Blind trust in Phil Scott

Anyone who has had a radio on in the past couple days has probably heard Phil Scott moaning and sounding sooo hurt over how mean his gubernatorial primary opponent Bruce Lisman is being to him. Says Scott’s campaign: “For month’s Bruce Lisman has lied to voters about Phil’s record.” Philscottphilscott

In aggressive campaign ads, Lisman is raising the appearance  of a conflict of interest over Scott’s ownership in Dubois Construction company should he win election to the Governor’s office. Dubois does millions of dollars in contracted State of Vermont business: Since 2001, DuBois Construction has received $3.785 million  in payments from the state Agency of Transportation, The Department of Forests, Parks and Recreation, and the Departments of Buildings and General Services  and Fish & Wildlife.

If elected, Scott says, he is planning to form a blind trust to handle his interest in the business, but Lisman and others are skeptical that this maneuver adequately addresses the ethical implications. The Vermont Democratic Party commented: “Scott would still be completely aware of where his private profits were coming from and which policies could increase them while he collects a state salary.”

I wrote a diary in May about how Scott has handled the issue in his past.  When he began his campaign Scott commented on his contracting ethics to  When a project he has supported as an elected official goes out to bid, Scott said he makes sure his company does not seek the contract. So he said. But a closer look reveals that this hasn’t exactly been his practice.

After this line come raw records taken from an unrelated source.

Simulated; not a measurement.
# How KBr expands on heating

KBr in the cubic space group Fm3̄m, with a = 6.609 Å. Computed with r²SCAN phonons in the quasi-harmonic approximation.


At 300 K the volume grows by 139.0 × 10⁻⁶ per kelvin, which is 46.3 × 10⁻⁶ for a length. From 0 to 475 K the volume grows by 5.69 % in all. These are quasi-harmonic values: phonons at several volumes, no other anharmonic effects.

As a state senator Scott served on the Senate Transportation Committee and successfully lobbied Senator James Jeffords (PDF p. 10) to put a certain provision in Federal  legislation for specific transportation funding.  Vermont (USA) Senator Jim Jeffords (I-VT) credited Vermont State Senator Phil Scott (R-Washington County) with the provision in the new federal transportation legislation adding modern roundabout projects to the list of safety improvements eligible nationwide for 100 percent federal transportation funding.

And then, first while Scott was a state senator and later as Lt. Governor, Dubois Construction  submitted bids on contracts  receiving this particular federal funding when the monies became available in Vermont. Total potential worth of the bids on these projects: $15 million.

Over several years, Dubois Construction bid on at least three Vermont state roundabout projects, including two since he became Lt. Governor.

One bid in 2008 was worth $1,388,412.00 [CONTRACT ID : 04B198], one in 2011 worth $1,754,788.83 [CONTRACT ID : 08B126], and in 2013 (what would have been a biggie) worth $11,953,592.58 [CONTRACT ID : 78D082]. All his bids were in the middle of the pack, but not being the lowest bid, none was awarded to Scott’s company.

But the important point is he did bid on them  after lobbying for specific funding; taken together, the three bids would have been worth over 15 million dollars to Phil Scott and Dubois Construction.

Scott’s tax returns indicate that the bulk of his wealth is tied up in Dubois Construction. He has said he would temporarily distance himself from his construction business should he become governor, but he wants to return to it afterward.

Phil Scott may not like Lisman questioning his possible business conflict in the primary, but it is fair game. And regardless of his promised temporary blind trust arrangement, a good hard look at his company’s past and future state bidding is likely inevitable in the general election.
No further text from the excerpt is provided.